At this point, we discovered that my younger brother’s nag (“the mellow one”), which had been reluctant and surly from the outset, had actually ground to a halt up a barely perceptible incline and all the kicking in the world was insufficient to galvanise it into forward motion. Of course we discovered that our backsides were ill-prepared for several hours in the saddle and spent the rest of the afternoon waddling around the garden, but it was definitely a memorable experience worth repeating.
There are a number of places that offer short rides into the bush to view wildlife, or, if you are a seasoned rider, you could consider a longer riding safari somewhere like Kenya’s Masai Mara or the Okavango Delta in Botswana.
Fancy yourself galloping across the plains? Click here for more information on riding safaris.
08th
“Luxury” is one of those words that is bandied around shamelessly to the point where you become almost numb to what it actually means. Rather like an exclusive club that you’ve skulked into without the necessary qualifications, it seems somehow nefarious and indulgent. Most definitions angle towards material exces: big cars, expensive hotels, small delicacies on big white plates with equally large price-tags. Which is all very well and dandy if this is what blows your hair back. Back to that old cliché: wealth doesn’t bring happiness. Actually, it probably does, but more to the point is what you do with your available spondoolies. The interesting thing is that the richest experiences don’t necessarily cost the earth.

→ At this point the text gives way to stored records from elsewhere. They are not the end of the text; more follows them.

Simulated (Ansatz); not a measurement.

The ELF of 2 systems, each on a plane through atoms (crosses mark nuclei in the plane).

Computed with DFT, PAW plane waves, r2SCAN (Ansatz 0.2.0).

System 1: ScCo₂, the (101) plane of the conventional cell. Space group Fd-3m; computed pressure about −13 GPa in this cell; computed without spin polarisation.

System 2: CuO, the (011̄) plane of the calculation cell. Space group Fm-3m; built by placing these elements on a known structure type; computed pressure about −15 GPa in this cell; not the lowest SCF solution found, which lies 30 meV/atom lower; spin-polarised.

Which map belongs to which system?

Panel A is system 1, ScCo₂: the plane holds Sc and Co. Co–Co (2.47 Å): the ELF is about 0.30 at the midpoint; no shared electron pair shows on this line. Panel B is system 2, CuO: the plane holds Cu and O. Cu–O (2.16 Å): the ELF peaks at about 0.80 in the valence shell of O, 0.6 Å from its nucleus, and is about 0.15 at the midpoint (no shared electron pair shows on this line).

A few years ago, while camping in Namibia, I had one of the most surreal nights of my life. The tent was tiny – just a taut mosquito net between me and the stars. During the deepest part of the night when even the crickets seem to stop humming, an odd feeling woke me. I remember being aware of the quality of the darkness – it was not quite right. Lying still, I took stock of my surroundings and then the side of the tent shifted slightly, almost as though the wind had suddenly gusted.
Looking up, I became aware of shades of night above me and suddenly came properly awake with the realisation that what I was looking at was the underside of an elephant. With two fore-feet against the side of the tent (only a couple of inches from my prone form), the animal was stretching gently over the tent to reach some ripe fruit on a bush. Weirdly, I didn’t start thinking of the inconvenience of being crushed to death at that moment, but lay there marvelling at the size and quietness of this animal. I could smell its grassy scent and hear its knees rubbing against the canvas from time to time.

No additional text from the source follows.